Human Appearance Transfer
Abstract
We propose an automatic person-to-person appearance
transfer model based on explicit parametric 3d human representations
and learned, constrained deep translation network
architectures for photographic image synthesis. Given
a single source image and a single target image, each
corresponding to different human subjects, wearing different
clothing and in different poses, our goal is to photorealistically
transfer the appearance from the source image
onto the target image while preserving the target shape
and clothing segmentation layout. Our solution to this new
problem is formulated in terms of a computational pipeline
that combines (1) 3d human pose and body shape estimation
from monocular images, (2) identifying 3d surface colors elements
(mesh triangles) visible in both images, that can be
transferred directly using barycentric procedures, and (3)

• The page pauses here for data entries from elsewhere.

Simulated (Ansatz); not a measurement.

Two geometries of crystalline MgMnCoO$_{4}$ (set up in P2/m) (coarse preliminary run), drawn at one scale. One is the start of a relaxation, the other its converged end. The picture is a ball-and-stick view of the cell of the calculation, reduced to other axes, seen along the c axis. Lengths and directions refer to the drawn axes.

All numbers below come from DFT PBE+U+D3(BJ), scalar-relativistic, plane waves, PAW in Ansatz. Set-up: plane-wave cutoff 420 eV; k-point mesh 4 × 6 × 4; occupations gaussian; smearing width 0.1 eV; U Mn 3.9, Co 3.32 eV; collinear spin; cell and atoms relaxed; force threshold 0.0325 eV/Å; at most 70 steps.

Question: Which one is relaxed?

predicting surface appearance missing in the first image but
visible in the second one using deep learning-based image
synthesis techniques. Our model achieves promising results
as supported by a perceptual user study where the participants
rated around 65% of our results as good, very good
or perfect, as well in automated tests (Inception scores and
a Faster-RCNN human detector responding very similarly
to real and model generated images). We further show how
the proposed architecture can be profiled to automatically
generate images of a person dressed with different clothing
transferred from a person in another image, opening
paths for applications in entertainment and photo-editing
(e.g. embodying and posing as friends or famous actors),
the fashion industry, or affordable online shopping of clothing.